The Middleton Community Orchestra finished its 2011-2012 season with a Wednesday night concert before a quite respectable audience in the ample auditorium of the town's performing arts center.
The program, as usual, was ambitious. To be sure, the opener was something of a throwaway. The 19th-century Viennese operetta composer Franz von Suppé wrote many delightful overtures that linger in the repertoire, but the overture to Jolly Robbers is not really among the prime examples. And the orchestra had some trouble tightening its ensemble in the slow beginnings, though it rallied for the fast finish.
But the serious business of the program was embodied in two very substantial works.
One was Mozart's Piano Concerto No. 23 in A major. This is a remarkably melodious score, even for Mozart, with particularly rich writing for the winds. The soloist for this was splendidly suitable for it. Thomas Kasdorf, a UW Music School product, has had, in his varied experience so far, extensive involvement in playing chamber music, and that showed.
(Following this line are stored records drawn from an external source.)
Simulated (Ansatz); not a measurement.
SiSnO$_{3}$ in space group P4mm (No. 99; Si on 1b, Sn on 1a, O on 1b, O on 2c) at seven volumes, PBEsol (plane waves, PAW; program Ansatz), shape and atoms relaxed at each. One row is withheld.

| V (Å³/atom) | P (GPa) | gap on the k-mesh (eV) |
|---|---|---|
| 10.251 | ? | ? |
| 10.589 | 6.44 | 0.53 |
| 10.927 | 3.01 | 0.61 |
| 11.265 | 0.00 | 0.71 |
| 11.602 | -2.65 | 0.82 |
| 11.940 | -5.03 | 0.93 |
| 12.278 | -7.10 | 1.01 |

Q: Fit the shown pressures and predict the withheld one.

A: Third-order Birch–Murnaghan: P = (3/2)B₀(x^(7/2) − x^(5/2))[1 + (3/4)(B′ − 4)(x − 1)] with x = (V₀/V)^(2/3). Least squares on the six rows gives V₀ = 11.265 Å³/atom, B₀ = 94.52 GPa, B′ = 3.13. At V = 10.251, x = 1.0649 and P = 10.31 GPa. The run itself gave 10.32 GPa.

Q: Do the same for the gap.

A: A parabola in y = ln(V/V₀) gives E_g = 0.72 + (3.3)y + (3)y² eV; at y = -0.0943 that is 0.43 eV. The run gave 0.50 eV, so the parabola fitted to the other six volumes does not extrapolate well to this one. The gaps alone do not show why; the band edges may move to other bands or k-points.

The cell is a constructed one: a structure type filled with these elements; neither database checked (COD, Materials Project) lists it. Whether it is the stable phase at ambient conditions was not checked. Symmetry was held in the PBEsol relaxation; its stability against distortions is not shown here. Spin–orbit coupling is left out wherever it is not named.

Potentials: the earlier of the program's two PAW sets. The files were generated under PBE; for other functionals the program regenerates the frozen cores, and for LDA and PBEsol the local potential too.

Quite avoiding the temptations to virtuosic display and showy overstatement, he treated his assignment with a gentle delicacy, even fragility, that brought intimacy to the wing movements, and a particular poetry to the dreamy slow movement. There Kasdorf's exchanges with the woodwinds (playing beautifully) reminded me of much of Mozart's Quintet for Piano and Winds. Mozart composed the concertos of this vintage as display vehicles for himself in his Vienna concerts, and one could hear in this one, perhaps more than in any of the others, how very personal a piece it must have been for him.
Moving on without an intermission, we were treated to no less a masterpiece than the Fourth Symphony of Brahms. This is a large-scaled, burly work that one usually hears played by a large orchestra. And, indeed, it is in the Madison Symphony Orchestra's repertoire for next season. But Brahms himself was less worried about volume and numbers than about quality of playing. He particularly delighted in working with Hans von Bülow's Meiningen Court Orchestra, which premiered this score with only 50 players.
The MCO extended beyond that number only by about a dozen. They confronted a score that demands both expert playing and precise ensemble. One could certainly notice blemishes and rough spots: the brass, and particularly the horns, seemed not always tidy, for instance, but the woodwinds managed their tricky functions, and the strings brought off very well the wicked filigrees imposed on them. The opposed seating of the first and second violin sections gave proper definition to the many moments of subtle antiphony that Brahms devised for them.
The point is that these players poured into their performance a fullness of commitment and a recognizable joy in being able to have a go at this symphony. In the final judgement, they made it sound the magnificent work that it is.
Conductor Steve Kurr has fashioned his orchestra as an impressive gathering of both amateur and professional musicians who want to make music together at a high level of quality. They grow from strength to strength under his leadership. And they represent not only a credit to their namesake community, but one more blessed resource for musical life in the Madison area.